Well, yes and no. One of the reasons chicken is so wine-friendly is because it's fairly neutral and takes on the character of the seasoning and method of preparation. That should make things pretty straightforward: grilled chicken can take a bigger wine; fried chicken needs bright acidity to combat the grease. It's all cut-and-dried. So which dish went better with the Vouvray, how did the Sauvignon Blanc fare and what about Pinot Grigio? Find out how your favorites did, and what the wild card winner was in our KFC Challenge!
The Wine List
I've opted to offer a selection of popular white wines with today's menu. It's summer and chicken, so what do you want, Barolo with your KFC? Actually I included a rosé and a red just for fun.
2008 Y3 Sauvignon Blanc - A lean, high acid wine.
2010 Bottega Vinaia Pinot Grigio - A classic mid-weight white.
2010 Verderol Verdejo - A richer, yet still fruity wine.
2010 Valley of the Moon Unoaked Chardonnay - A crisp Chardonnay.
2010 Sauvion Vouvray - A bright off-dry white.
2010 Dr. K Frank Semi-Dry Riesling - A rich, perfumed off-dry white.
2010 Prieure de Montezargue Tavel - A classic Provencal rosé
2009 Tapena Tempranillo - An easy drinking, fun red.
What did you expect, Beef Wellington? Of course we got a bucket, split between original recipe and grilled, plus an order of hot wings (what they call dipped wings around these parts), a BBQ pulled chicken sandwich, as well as a classic grilled chicken sandwich that comes with bacon and cheese.
Yup, that's what the folks over at KFC seem to want us to call their grilled chicken. I mean, it's on the bucket. Of course, this is not really grilled chicken; it's roast chicken that's been branded.
As that, it's not bad at all. Mild and plain, a good foil for white wine, or so you would think. The Sauvignon Blanc turned fairly fruity and oddly tart here, as did the Verdejo. Both the Vouvray and the Riesling were just too much for the chicken, totally covering the bird's flavor, though the Riesling did taste delicious.
Both the rosé and the Chardonnay worked pretty well with this dish, offering a nice textural complement to the chicken while finishing cleanly and fresh.
The Tempranillo just turned tannic and flat, and that left us one wine as a winner.
Finding a use for Pinot Grigio!
OK, don't get me wrong, there are many great opportunites to showcase a great Pinot Grigio's qualities. I just never thought KGC was gonna be one of them!
This wine really rocked it. The pairing brought the mineral backbone of the wine to the fore, and the fruit and texture of the wine were perfectly matched to the chicken. This was one of those pairings where both the food and the wine were improved and I was surprised. Happily surprised.
Original Recipe KFC
I've always had good succes with rather bright, crisp wines and fried chicken. No reason to think this time would be any different, but it was.

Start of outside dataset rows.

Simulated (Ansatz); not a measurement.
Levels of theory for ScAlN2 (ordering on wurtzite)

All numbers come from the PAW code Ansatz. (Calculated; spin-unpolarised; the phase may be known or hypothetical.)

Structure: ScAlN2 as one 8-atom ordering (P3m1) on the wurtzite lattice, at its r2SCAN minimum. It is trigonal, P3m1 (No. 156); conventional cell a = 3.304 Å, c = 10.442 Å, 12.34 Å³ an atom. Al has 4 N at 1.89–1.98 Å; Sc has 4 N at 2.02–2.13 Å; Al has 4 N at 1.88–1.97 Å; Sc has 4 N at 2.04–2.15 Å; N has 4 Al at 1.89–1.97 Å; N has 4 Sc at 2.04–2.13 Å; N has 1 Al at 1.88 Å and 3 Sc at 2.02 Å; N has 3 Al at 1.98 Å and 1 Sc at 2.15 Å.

Again, the Sauvignon Banc was not up to the challenge, lacking the fruit and richness to match up with the fried chicken, a problem that also plagued the rosé. The Pinot Grigio on the other hand showed just a touch of thinness and lacked the mineral vibe it showed with the grilled chicken.
We got closer with the Verdejo, which did show a touch of mineral along with big melon fruit, but it was overpowered by the chicken. The Riesling, in all its off-dry glory, did the opposite, manhandling the chicken and dominating the palate.
Once again the Tempranillo failed to impress, though the pairing was much better than with the grilled chicken. A bit of a surprise.
Fried Chicken Two Ways
Food and wine pairing can roughly be broken down into two strategies for success: complement or contrast.
In this case, we had winners with both:
The Chardonnay was predictably lean and focused in the mouth, not offering a lot of depth of flavor but the acid was a perfect foil for the greasy chicken, and the interplay of fat and acid on the finish, along with the subtle fruit and chicken flavors, was tasty.
The noticable sweetness of this wine was pretty much tamed by the chicken, though you could still feel it, literally, making this a perfect textural match. The intensity of fruit here did cover much of the chicken flavor but it wasn't so strong that the spice notes were obscured, creating a nice spicy/fruity interplay of flavors.
These are not Buffalo wings, but rather crispy battered wings infused with some raw spiciness, a challenging combo to pair with wine.
These little buggers were really tough on the wines, stripping the fruit from the Sauvignon Banc, the Pinot Grigio and the Chardonnay.
Both the Verdejo and the rosé managed to offer some supporting fruit here, highlighting the spice but offering some contrasting tones.
The Tempranillo fought its way towards the top of the rankings, not because of anything other than the tannins offering some distraction from the heat.
The Riesling showed very well here, almost covering the spice with its sweet fruit and allowing the chicken flavor to pop. While successful, this was more of a good showing for the wine than the food, not the ideal integrated pairing.
Hot wings and...
Another wine for the Vouvray here, and for much the same reasons. The flavor intensity and texture of the Vouvray were just about ideal for these little winglets. You could taste the spice and that brought the fruit of the wine out but then on the finish the acid kicked in, helping clean everythng up and letting the meaty flavor out to play. This is a winner!